Then, government must do no harm — or more precisely, stop doing harm. It is stifling what the great John Maynard Keynes called the "animal spirits" of British entrepreneurs and businessmen, the drive and risk-taking of which Britain's businessmen and workers are capable. 

Finally, it must recognise that the history of interventionist government is the history of the gap between intentions and successful implementation. Put differently, it must recognise that there are times when less is more, when the temptation to respond to a clamour for immediate results must be stifled lest the long-term performance of the economy suffer, when the itch to "do something" must be ignored rather than scratched.  
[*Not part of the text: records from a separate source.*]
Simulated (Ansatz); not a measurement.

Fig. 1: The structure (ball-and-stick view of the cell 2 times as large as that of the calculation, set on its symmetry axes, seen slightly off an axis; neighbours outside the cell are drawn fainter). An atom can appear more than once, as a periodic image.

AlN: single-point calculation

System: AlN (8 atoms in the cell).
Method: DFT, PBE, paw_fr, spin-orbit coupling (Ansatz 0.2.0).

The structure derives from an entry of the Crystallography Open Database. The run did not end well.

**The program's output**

The government inherited an unsustainable budget deficit. If there was any doubt about that before Greece focused policymakers on the speed with which a nation could become unable to borrow at affordable interest rates, that doubt is now gone. The question is not whether to get the fiscal house in order, but how to do it, and at what speed. And not only to satisfy international investors, who at the moment see Britain and its huge deficit as no more threatening than Germany with its reputation for fiscal probity, but also to set a predictable macroeconomic framework that reduces the uncertainty that is such a deterrent to the willingness of entrepreneurs small and large to invest in businesses and jobs.

The government has decided that the way forward is deficit reduction, quickly. Theoretically, it is to cut £3 of spending for every £1 to be raised by taxes, and get the deficit down to comfortably sustainable levels by the end of this parliament. It is the timing rather than the goal that is the source of controversy. Too fast, says the shadow Chancellor, Ed Balls. The pace of deficit reduction, already (he argues) a major source of slowing growth and rising unemployment, will produce a recession, exacerbating rather than reducing the deficit. He might be right; he certainly is not certainly wrong, and the latest economic data, showing the economy is slowing, seem to be coming in on his side of the argument. But then again neither is the Chancellor wrong to defend the course he has chosen by pointing out the dire consequences for the deficit of the rise in borrowing costs that would certainly follow in the absence of a credible deficit-reduction plan — his. Both approaches stand on equally firm ground, at least theoretically and at least in the short run.